He’ll have a lot to prove this summer, likely in South Bend.

Richard Gallardo Larry Kave/Myrtle Beach Pelicans

Some truths seem unfair. Some are unfair. Often, international prospects are initially assessed on their signing bonuses. Five-figures, especially in the lower fives, and the player was likely an afterthought. (Otherwise, he’d have gotten a larger bonus.) As a player creeps toward or reaches seven figures in a signing bonus, he has expectations rightly or wrongly. While some are fascinated by the players, others are inspired simply by the number after the dollar sign. Today’s topic, Richard Gallardo, inked an initial contract in July 2018 with a $1 million figure attached to it.

Richard Gallardo, right-handed pitcher

Born September 6, 2001. Maracay, Venezuela
Singed by the Cubs as an international free agent.

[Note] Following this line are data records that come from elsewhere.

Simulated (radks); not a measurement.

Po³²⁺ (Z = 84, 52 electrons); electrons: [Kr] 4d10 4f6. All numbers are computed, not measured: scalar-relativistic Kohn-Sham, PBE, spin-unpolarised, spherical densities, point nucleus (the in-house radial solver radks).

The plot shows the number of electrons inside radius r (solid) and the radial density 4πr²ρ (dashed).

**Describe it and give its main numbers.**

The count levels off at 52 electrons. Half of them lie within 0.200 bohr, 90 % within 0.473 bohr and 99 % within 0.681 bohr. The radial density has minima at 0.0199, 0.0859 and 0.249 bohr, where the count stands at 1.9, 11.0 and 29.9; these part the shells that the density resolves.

From the jump, Gallardo’s draw was his repertoire. While with some pitchers, it’s the velocity, or whispered promise of velocity, Gallardo already had a string of usable pitches to be crafted. The velocity as he hit stateside was already 92, if I recall correctly. That isn’t bad for a high school senior, which is what he scaled to. The string of pitches was, and remains, the draw.

After missing 2020 along with almost every other prospect, Gallardo’s 2021 numbers in Low-A were... ordinary. On the other hand, he was almost three years younger than the average hitter he faced. A person could write a 3,000-word synopsis of his 2021 campaign, and one thing will be more important than anything on the sheet. If he is successful in 2022 in Advanced-A South Bend, most everything not yet delivered will be forgiven.

Adbert Alzolay and Justin Steele came of age in the Cubs pipeline in Advanced-A. Quite a few others withered and disappeared at the same point. As much as people dig fantasy prognostication based on non-convincing numbers, that isn’t my preference. Gallardo did well enough to be penciled into a rather capable South Bend 2022 rotation. What he’s doing now, and what he does in March, dwarfs what he did in 2021. Gallardo has supporters and detractors based on anecdotal information. If he carves in Advanced-A, he has trade value, and the Cubs won’t want to trade him. (It’s not irony that those almost always seem to go in the same direction.)

I have no qualms with saying “I have no idea on Gallardo.” The repertoire is there. He’s still young. At some point, he’s greatly benefited by having “that one year.” He hasn’t yet. Maybe it’s believing in himself, or having the right pitching coach, or the right catcher, at exactly the right moment. As for me? I’ll be supportive of Gallardo, hoping this is his year.